A simple script for importing the Processed_Network_dataset from the TON_IoT dataset into your elasticsearch instance with a suggested index mapping in JSON format.
Please note: This script will NOT create an elasticsearch index for you. You need to do this beforehand yourself.
The suggested elasticsearch mapping used by this script can be found in the
elasticsearch_toniot_index_mapping.json
file.
Clone this project into a directory. You'll then need to download the TON_IoT dataset from the official source.
However, only the Processed_Network_dataset part is supported, so it is enough to only download this part.
The dataset comes in 23 separate CSV files (Network_dataset_1.csv
- Network_dataset_23.csv
), which need to be
placed in the data folder of this project.

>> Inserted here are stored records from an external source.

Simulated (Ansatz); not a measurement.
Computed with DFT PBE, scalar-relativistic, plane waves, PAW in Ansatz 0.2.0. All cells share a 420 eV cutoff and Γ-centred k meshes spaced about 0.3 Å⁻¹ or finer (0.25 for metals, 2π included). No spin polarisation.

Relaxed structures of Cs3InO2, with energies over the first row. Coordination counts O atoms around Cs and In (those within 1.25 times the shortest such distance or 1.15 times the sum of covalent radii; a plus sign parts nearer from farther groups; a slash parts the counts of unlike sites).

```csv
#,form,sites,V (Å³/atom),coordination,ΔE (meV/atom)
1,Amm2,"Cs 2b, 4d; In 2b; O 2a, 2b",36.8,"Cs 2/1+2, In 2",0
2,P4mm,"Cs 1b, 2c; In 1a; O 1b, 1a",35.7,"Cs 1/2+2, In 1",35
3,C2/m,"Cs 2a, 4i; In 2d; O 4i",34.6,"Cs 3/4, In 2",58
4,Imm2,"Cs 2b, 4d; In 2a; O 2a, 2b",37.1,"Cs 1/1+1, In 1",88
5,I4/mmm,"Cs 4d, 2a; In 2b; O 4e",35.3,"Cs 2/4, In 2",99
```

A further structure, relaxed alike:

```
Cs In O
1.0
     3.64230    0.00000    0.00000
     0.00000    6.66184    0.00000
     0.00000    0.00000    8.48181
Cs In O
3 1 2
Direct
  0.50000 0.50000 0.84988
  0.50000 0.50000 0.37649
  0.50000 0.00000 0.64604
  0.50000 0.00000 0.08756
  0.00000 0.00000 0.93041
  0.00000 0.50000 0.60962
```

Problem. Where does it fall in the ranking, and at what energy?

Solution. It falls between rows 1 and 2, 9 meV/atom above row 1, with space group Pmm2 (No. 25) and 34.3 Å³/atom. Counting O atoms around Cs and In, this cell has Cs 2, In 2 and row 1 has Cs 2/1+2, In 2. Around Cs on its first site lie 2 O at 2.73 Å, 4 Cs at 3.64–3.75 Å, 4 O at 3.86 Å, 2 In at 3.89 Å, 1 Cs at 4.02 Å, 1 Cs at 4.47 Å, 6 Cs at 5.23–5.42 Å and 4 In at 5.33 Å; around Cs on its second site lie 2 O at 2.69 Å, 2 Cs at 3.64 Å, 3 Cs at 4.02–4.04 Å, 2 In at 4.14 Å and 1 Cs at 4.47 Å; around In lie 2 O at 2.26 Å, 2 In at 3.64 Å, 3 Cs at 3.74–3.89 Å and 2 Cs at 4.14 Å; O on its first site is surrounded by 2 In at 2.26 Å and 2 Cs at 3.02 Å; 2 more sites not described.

Next, I recommend using a virtualenv to create a separate python instance besides your default one. To create a
virtualenv, you need to install the package to create one through sudo apt-get install virtualenv
and create the
environment with virtualenv <env_name>
. You can then activate it with source <env_name>/bin/activate
and install
the required packages for this script with pip install -r requirements.txt
.
Finally, you can run this script with python with python run.py -u <es_user> -p <es_password> -i <es_index> [-e <es_host> -p <es_port> -m <http_method> -l]
. See python run.py -h
for a detailed
explanation of all accepted parameters.